Author Topic: Payload dictation for SP version  (Read 1205 times)

0 Members and 1 Guest are viewing this topic.

marcusvdt

  • Sr. Member
  • ****
  • Posts: 152
  • Karma: 6
  • Researching
    • View Profile
Payload dictation for SP version
« on: April 10, 2015, 06:42:00 PM »
Hi!
 :o I just discovered the SP version of Voice Commando does not allow open dictation payloads, right?
Is it possible to enable the open dictation on it so can interact with a google search for example?

For a Google search, I will always need to say something that I can't predict what it is, for example, like I do when I use Samsung's VR engine on my phone, where I can say:
"Google notícias de santos"
In this specific example, my phone will use an online engine to convert my speech to text and it will search for it.

I'm wondering if I can have more flexibility with VC, while interacting with applications. For example, I'd like to be able to search for a video from my personal videos using open dictation to enter the name of the video to be searched, not a predefined payload xml.
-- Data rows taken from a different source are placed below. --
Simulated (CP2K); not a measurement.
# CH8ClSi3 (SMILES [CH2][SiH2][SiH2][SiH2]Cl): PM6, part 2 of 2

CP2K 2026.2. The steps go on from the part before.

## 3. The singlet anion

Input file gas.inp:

I was briefly reading the docs from MS about the SP 11 and it seems it is possible. Of course this is beyond my current knowledge of actually how it is done in details, so sorry if I'm asking something too much difficult to achieve.


This is a feature very desired for my plans with VC in the near future. For example, I should be able to dictate a new calendar entry and the like.

Please correct me and clarify if I'm talking complete bullshit.  :bonk

Thanks.
« Last Edit: April 10, 2015, 06:51:02 PM by marcusvdt »

jitterjames

  • Administrator
  • Hero Member
  • *****
  • Posts: 7715
  • Karma: 116
    • View Profile
    • VoxCommando
Re: Payload dictation for SP version
« Reply #1 on: April 10, 2015, 07:30:51 PM »
It is simply not possible, no matter how much we would like it to be.  That is why we did not implement it.

Where in those documents that you refer to does it say that dictation is supported?  If I search on the page that you link to for dictation nothing is found.

Even if it were supported it is unlikely that it would yield very good results.  The SP engine uses a lower fidelity of sound and does not support training.

marcusvdt

  • Sr. Member
  • ****
  • Posts: 152
  • Karma: 6
  • Researching
    • View Profile
Re: Payload dictation for SP version
« Reply #2 on: April 10, 2015, 08:13:21 PM »
No, it does not say dictation literally. For lack of knowledge of how VR engines actually work, I may have mistakenly understood that the engine allows conversion from whatever you speech to text, but seems I'm completely lost as to how VR actually works in any software.

On this page they say there is a conversion from speech to text, and this where I based my original question.
https://msdn.microsoft.com/en-us/library/hh378337(v=office.14).aspx
Quote
A speech recognition engine (or speech recognizer) takes an audio stream as input and turns it into a text transcription.


marcusvdt

  • Sr. Member
  • ****
  • Posts: 152
  • Karma: 6
  • Researching
    • View Profile
Re: Payload dictation for SP version
« Reply #3 on: April 10, 2015, 08:34:14 PM »
Reading more now, and getting a better idea.
https://msdn.microsoft.com/en-us/library/hh378458%28v=office.14%29.aspx

I thought VR engines were able to construct words from scratch, based on phonetic sound combined with the language locale that is set. That way I would be able to dictate a word that does not exist in my language just by saying the phonetics of each part of the word...
But it seems it needs a grammar to actually try to match the phonetic sounds to predicted words. So, without a grammar containing all the possible words that you may want to say, it won't have anything to match and hence will just ignore unknown sounds.
Then, if this is the only way a VR engine is able to work (which now makes sense to me), how in the hell some of the so called assistants can identify what I'm saying for a web search or for creating a new note on my phone?
Do they have huge collection of all the possible grammars available for a spoken language? Maybe they are self updating the grammar with information from users?